In a way, Stan Salett is an American hero. He personifies a myriad of ideal qualities: the conscientious work ethic, talent, tenacity, and intuitiveness about the various communities of social action. His memoir, The Edge of Politics: Stories from the Civil Rights Movement, the War on Poverty and the Challenges of School Reform, tells the story with resonance and zip.
Born in the midst of the Depression, Salett was raised by a family with modest financial resources, and an impressive dedication to its neighborhood/district. His parents were a part of various political causes and campaigns, and an uncle was the assistant U.S. attorney for Boston.
During Salett’s graduate school years at Columbia he joined the Congress of Racial Equality (CORE), a Civil Rights organization, exposed the discriminatory housing policies at the University, and later, helped fashion the strategy for Martin Luther King’s 1963 March on Washington—of 250,000 participants. That and the post-election “buzz” from John F. Kennedy’s presidency lured him to Washington.
Initially, he obtained a position with the Department of Labor that routed into the Administration and its Persons of Influence.
Heady contact with Ted Sorenson, Sargent Shriver, Robert F. Kennedy, and members of Congress pumped the twentyish Salett—and the country—with endless optimism and hope.
“The first bellwether for my generation was the election of President Kennedy. Kennedy’s characterization of his prime audience as a “new generation of Americans” seemed to speak to us directly that it was our time to assume the country’s leadership.”
Educational and social projects simmered, as did the not-quite-publicly-confronted issue of Civil Rights, and few knew—yet—about Viet Nam.
After the Assassination, the country was deflated, but Johnson picked up Kennedy’s important initiatives and swept most of them through Congress within his self-imposed benchmark of a thousand days. Salett’s beloved Head Start and Upward Bound programs emerged from the Johnson era; nearly fifty years later, they persist, capitalizing thousands of college tuitions for underprivileged students.
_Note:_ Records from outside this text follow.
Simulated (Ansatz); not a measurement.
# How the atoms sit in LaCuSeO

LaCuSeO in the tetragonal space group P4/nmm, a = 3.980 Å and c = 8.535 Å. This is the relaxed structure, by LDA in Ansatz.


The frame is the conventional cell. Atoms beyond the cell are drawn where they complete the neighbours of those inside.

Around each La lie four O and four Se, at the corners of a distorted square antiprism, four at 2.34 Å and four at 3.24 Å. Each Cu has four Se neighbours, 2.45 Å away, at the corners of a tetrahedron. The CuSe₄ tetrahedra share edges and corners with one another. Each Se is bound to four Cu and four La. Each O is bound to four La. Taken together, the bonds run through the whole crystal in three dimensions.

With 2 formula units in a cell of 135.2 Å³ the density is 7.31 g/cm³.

Later, Salett and then Attorney General Robert F. Kennedy, would inaugurate the Economic Recovery Act to underwrite before, after, and summer school programs, and shape legislation to curb juvenile delinquency.
In the 1970s, 1980s and 1990s, he—alongside others–would restore the New Jersey public schools to a system of excellence, become an advocate for more efficient federal governance, a deputy finance director with the 1980 Presidential Campaign of Ted Kennedy; relocate to Maryland, reconstitute himself into an educational consultant for pupils and parents, campaign successfully for a position on the school board, and proceed to advise American and Soviet businesses for strategic guidance.
Still, with all of his tentacles of importance in corporate, scholastic, and political orbits, Salett has not received out-loud, public recognition. That may be his choice. Either way, he is worthy of it.